The basic premise of most Yakuza games tends to follow a specific formula: the big players of the game are introduced, we learn of the crime at the center of everything, then the game makes you spend a dozen or so hours slowly building up Kiryu and friends’ power and unraveling everything until you reach the final showdown. The final showdown, by the way, fucking rocks every time, just from an emotional standpoint. But this is the formula, and even when RGG Studio has made modifications to the formula, the basic structure remains.
With Yakuza 5, we split our time between five separate characters in five separate cities: Kiryu in Nagasugai (Fukuoka), Saejima in Tsukimino (Sapporo), ex-baseball player Tatsuo Shinada in Kineicho (Nagoya), Shun Akiyama and Haruka Sawamura in Sotenbori (Osaka) and everybody gathering in Kamurocho (Shinjuku). Each character gets a roughly equivalent four-chapter section of the game, with their own set of side-missions and sub-stories. Each section is pulling some hefty loads, having to do a bunch of characterization and narrative moving-and-shaking at high speeds just to make sure everything makes sense and connects at the end. RGG Studio largely pulls it off, but not without some sacrifices, and this might be the closest game I’ve come to in the series (aside from Lost Judgment) where things just didn’t land for me.
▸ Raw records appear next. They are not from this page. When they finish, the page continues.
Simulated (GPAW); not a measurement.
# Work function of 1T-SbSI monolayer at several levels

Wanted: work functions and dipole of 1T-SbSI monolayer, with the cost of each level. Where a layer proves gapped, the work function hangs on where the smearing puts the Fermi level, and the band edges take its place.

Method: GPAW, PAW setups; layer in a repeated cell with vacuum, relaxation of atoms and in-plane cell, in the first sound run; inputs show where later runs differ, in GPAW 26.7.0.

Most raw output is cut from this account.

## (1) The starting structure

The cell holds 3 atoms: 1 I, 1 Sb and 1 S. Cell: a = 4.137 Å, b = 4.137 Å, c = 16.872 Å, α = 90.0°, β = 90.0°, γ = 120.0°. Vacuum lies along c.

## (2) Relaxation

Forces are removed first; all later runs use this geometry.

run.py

What I can’t deny is that Yakuza 5 delivers on one of the things I look for in these games, which I will quote from my review of Lost Judgment: “the high melodrama of watching big beefy dudes brawling to protect the things and people they love.” You get that in spades here. Loads of peak emotional moments and surprisingly tender scenes featuring shirtless, tattooed musclemen throwing the fuck down for each other. It’s flawed, but easy to love.
This was also the first Yakuza game where I felt like I could see the Big Theme of the story – “Dreams” – from space. Dreams sit at the heart of every character’s motivations in Yakuza 5, from Kiryu’s deferred dream of living a life free of yakuza bullshit with his family to Shinada’s ruined dream of playing pro baseball to Haruka’s dream-in-progress of being a pop idol. Dreams: everyone has them, even the incarcerated Saejima. And the conflict in the game stems from each of these protagonists’ dreams coming under threat. Dreams are powerful; they can cause characters to make major moral compromises, betray each other, and even stand fully at odds with one another. Dreams are a source of strength and a major vulnerability. Dreams can motivate and utterly drain you.
But to what end do the characters in Yakuza 5 get to attain their dreams? Kiryu realizes he can never run away from his life as a one-time yakuza kingpin. Haruka gives up on being a pop idol to spend time with Kiryu – itself a dream that will end up unfulfilled. Shinada will never go back to baseball, even as his search for the truth is satisfied. Akiyama is the only fully-actualized person in the game, someone whose dream came true years before (during the final showdown of Yakuza/Yakuza Kiwami) and who now helps other people realize their own dreams. It’s never simple. It can’t be. As much as these games are absolute fantasies, their grounding in realism has to occasionally put in some work. There are no happy endings.
Whether it’s the scope, the repetitive nature of the story, or the incessant reminders that the theme of the game is “dreams,” Yakuza 5 finds itself often reaching for the stars but falling just short. However, its dogged earnestness and tender moments ultimately won me over.